Water Supply Outlook March 2018

Updated: March 8, 2018

Mountain runoff forecasts (natural volumes for March to September 2018)

Milk River basin
  • Below average to above average for the March to September period
Oldman River basin
  • Above average to much above average for the March to September period
Bow River basin
  • Average to much above average for the March to September period
Red Deer River basin
  • Below average for the March to September period
North Saskatchewan River basin
  • Average to much above average for the March to September period

Precipitation can have a major impact on water supply between now and the end of September. The forecasts above assume that precipitation over the remainder of the winter period and through the summer will be normal. The range of possible precipitation scenarios is large however, and as a result, probable range forecasts and a minimal precipitation forecast of natural runoff volume are also provided for each individual basin. Since more information becomes known over time, forecast ranges will narrow. Streamflow volume forecasts are updated monthly from February to August (dependent on flood events).

Check our Forecaster's Comments throughout the month for updated information regarding runoff conditions.

Mountain snowpack

Snow accumulations measured in the mountains as of March 1, 2018:

  • Oldman River basin: above normal to much above normal, ranging from 113% at Allison Pass to 159% at Akamina Pass (6 sites surveyed; Akamina Pass snow pillow offline until 2019 season due to Waterton Fire).
  • Bow River basin: above average to much above average, ranging from 110% at Lost Creek South and Tent Ridge to 139% at Chateau Lawn (21 sites surveyed).
  • Red Deer, North Saskatchewan, Athabasca River basins:

    Red Deer River basin: generally much above average, Gable Mountain (133%) and McConnell Creek (121%) (2 sites surveyed).

    North Saskatchewan River basin: above average to much above average, ranging from 112% at Nigel Creek to 146% at Limestone Ridge (4 sites surveyed).

    Athabasca River basin: above average at Marmot-Jasper (112%) and Sunwapta Falls (118%) and much above average at Hinton (140%) (3 sites surveyed).

  • Upper Peace River basin in British Columbia: as indicated in British Columbia's Snow Survey and Water Supply Bulletin

Mountain snowpack is an important source of water supply to reservoirs in the spring. Accumulation at this time of year typically accounts for nearly three-quarters of the seasonal total.

Plains Spring Snowmelt Runoff Forecasts

Conditions are variable across the province, please refer to the map in the Plains Runoff Forecast section of our Maps and Data Summaries webpage.

Plains snowpack

  • Map of Snow course measurements taken at the end of February and the beginning of March in many areas of central and northern Alberta. Cypress Hills snow measurements were taken in late-February.
  • Environment Canada map of satellite estimation of plains snow water equivalent (SWE) as of March 6, 2018 is shown here.
  • Alberta Agriculture publishes maps of modelled plains snow accumulations and accumulations as compared to normal.

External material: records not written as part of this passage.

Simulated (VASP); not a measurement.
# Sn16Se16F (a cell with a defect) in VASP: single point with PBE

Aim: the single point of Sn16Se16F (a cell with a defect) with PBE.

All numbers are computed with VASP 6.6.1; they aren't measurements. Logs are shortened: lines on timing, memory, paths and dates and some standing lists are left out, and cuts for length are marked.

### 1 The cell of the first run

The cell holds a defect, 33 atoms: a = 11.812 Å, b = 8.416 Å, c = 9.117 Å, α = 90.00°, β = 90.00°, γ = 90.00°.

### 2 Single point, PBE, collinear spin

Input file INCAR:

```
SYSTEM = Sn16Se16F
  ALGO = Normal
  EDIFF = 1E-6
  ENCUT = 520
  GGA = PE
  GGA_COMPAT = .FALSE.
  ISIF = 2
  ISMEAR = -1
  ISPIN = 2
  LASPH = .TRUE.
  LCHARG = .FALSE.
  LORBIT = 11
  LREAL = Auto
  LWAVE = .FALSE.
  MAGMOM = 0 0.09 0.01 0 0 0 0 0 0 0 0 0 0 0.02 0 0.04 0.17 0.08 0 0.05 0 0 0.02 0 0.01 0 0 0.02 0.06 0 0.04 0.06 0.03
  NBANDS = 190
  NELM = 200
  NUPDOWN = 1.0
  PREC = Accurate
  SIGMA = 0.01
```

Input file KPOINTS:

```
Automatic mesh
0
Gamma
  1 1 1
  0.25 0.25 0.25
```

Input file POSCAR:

Contoured maps of precipitation amounts and as a percent of normal for the past month and for current and recent seasons are available here. Maps of precipitation amounts for the most recent day, week and month to date are available here.

Soil Moisture

Alberta Agriculture models soil moisture for non-mountainous, agricultural areas of Alberta. Modelled soil moisture compared to average as of February 28, 2018 is available here.

Long Lead Precipitation Outlooks

Environment Canada (issued on February 28, 2018): Temperatures is forecast to be normal for the March through May 2018 period. Precipitation is forecast to be above normal for the major portion of northern Alberta and normal for rest of the province for the March through May 2018 period.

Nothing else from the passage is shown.